Tuesday, August 5, 2008

10 Minutes: Eddie

I don't even know that much about him. I don't know anything more than what they have told me, and I don't know that I even get all of that. I don't know why he makes me feel this way, or why he's stuck in my head now the way he is. Because it's none of the obvious reasons. He's attractive enough, but there have been others that haven't struck me this way. Others who remind me of my own life, my immediate life, my wonderful life. He's nothing like I've known, and yet that's not the allure either. And the other thing, it's not just him...it's Them. THEY make sense to me. Even with my other favorite coupling, and even with the nice moments between the one that didn't really make sense...they do. And it's that which is stuck in my head, and I name it Eddie only because I can't name it Them and it's not Her either, because she's always been around, playing with my heart, by playing with his heart, or his, or his. No, the new factor is only him. Eddie.

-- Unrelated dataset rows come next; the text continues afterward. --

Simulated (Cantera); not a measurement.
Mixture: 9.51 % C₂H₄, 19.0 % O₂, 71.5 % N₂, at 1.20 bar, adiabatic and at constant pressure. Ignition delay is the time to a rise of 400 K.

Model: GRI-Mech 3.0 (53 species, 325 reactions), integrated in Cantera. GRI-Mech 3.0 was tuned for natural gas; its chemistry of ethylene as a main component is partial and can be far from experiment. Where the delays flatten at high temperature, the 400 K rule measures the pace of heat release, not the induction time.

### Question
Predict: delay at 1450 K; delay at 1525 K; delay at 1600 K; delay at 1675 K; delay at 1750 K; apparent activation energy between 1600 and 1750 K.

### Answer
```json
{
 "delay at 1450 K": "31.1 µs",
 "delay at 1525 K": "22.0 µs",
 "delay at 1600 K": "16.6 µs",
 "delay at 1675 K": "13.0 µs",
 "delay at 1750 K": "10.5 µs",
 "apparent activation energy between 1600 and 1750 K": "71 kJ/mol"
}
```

I don't know exactly what it is, but I do have some slight idea, a vague notion. For sure I have the feeling. Not usually disposed to real emotion in such situations, my heart clutched in my chest just as it would in real life when I saw him standing there. My heart ached when there was pain in his. He doesn't remind me of any of my own precious loves, nor even really of any situation I've been in. But nevertheless, when he stands there, I see everything that I love about the male species.

And what a species they are! I can see the fear and the passion and the feeling and the vulnerability and the uncertainty and the certainty, the strength and the flaws and the accessibility. I could reach out to him and reach out to every man I ever have, and every one that I never will be able to, now...and while it is a bit of a shame to know all those opportunities are not for me and not for this, and that it is a missed theoretical chance not just for me but for them, while I can still feel the disappointment for that, I was happy to be in those arms to feel it.

I guess that's perhaps what it is...Eddie isn't to me any reflection of me or my life or my experiences or my situation or my chances or my missed opportunities for things that never will be. But he is the image of what there simply...Is. That indescribable thing that DOES make my heart catch, that DOES make me wish - LONGINGLY - that things could be different, asking why oh why can't it all just have been written differently. I know what the outcome is going to be, unfortunately, I already know. And it's not with him, it's with the other one. I already knew that and I already didn't like that. But now they've introduced Eddie, and I can't bear to watch him go, as I know he is about to. I miss him already.

For all that he was, even in such a short amount of time, I truly loved him.